There is increased market volatility as tax bill makes progress and investors contemplate a number of changes. Most notably the corporate will move up to 21% while the top individual rate will drop to 37%. There are other changes involving things like the Alternative Minimum Tax, but at this point the Republicans are anxious to pass any bill.
There are a couple of Senate holdouts on the Republican side so we can still rally a few more times when they finally give in and agree to the bill.
The market is acting like it is starting to anticipate a 'sell the news' reaction to the bill at this point. The spike that was caused by a headline that the bill was close to done was sold this time and the indices are in the bottom end of the intraday range.
Due primarily to outperformance by small caps, breadth is quite strong at around 2 to 1 positive. There aren't that many big movers and no real compelling themes but there is plenty of green in a mix of stocks. The FAANG names -- Facebook (FB) , Amazon (AMZN) , Apple (AAPL) Netflix (NFLX) and Alphabet/Google (GOOG) , (GOOGL) -- are mediocre and there is concern that the rotation out of groups like semiconductors and biotechnology may pick up some steam.

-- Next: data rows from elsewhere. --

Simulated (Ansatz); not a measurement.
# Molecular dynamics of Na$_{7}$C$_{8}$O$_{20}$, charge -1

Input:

The FOMC announcement is coming up soon and as I say so often, the market loves to love the Fed. The rate hike is already baked in but market players will be looking for hints about the number of hikes in the year ahead. Right now it is expected that there will be 3 hikes in 2018. If that doesn't change I expect the buy buttons to be hit.
My gut feel is that the increased volatility is signaling that more dramatic market action is on the horizon. It is important to be ready for some fast moves in both directions.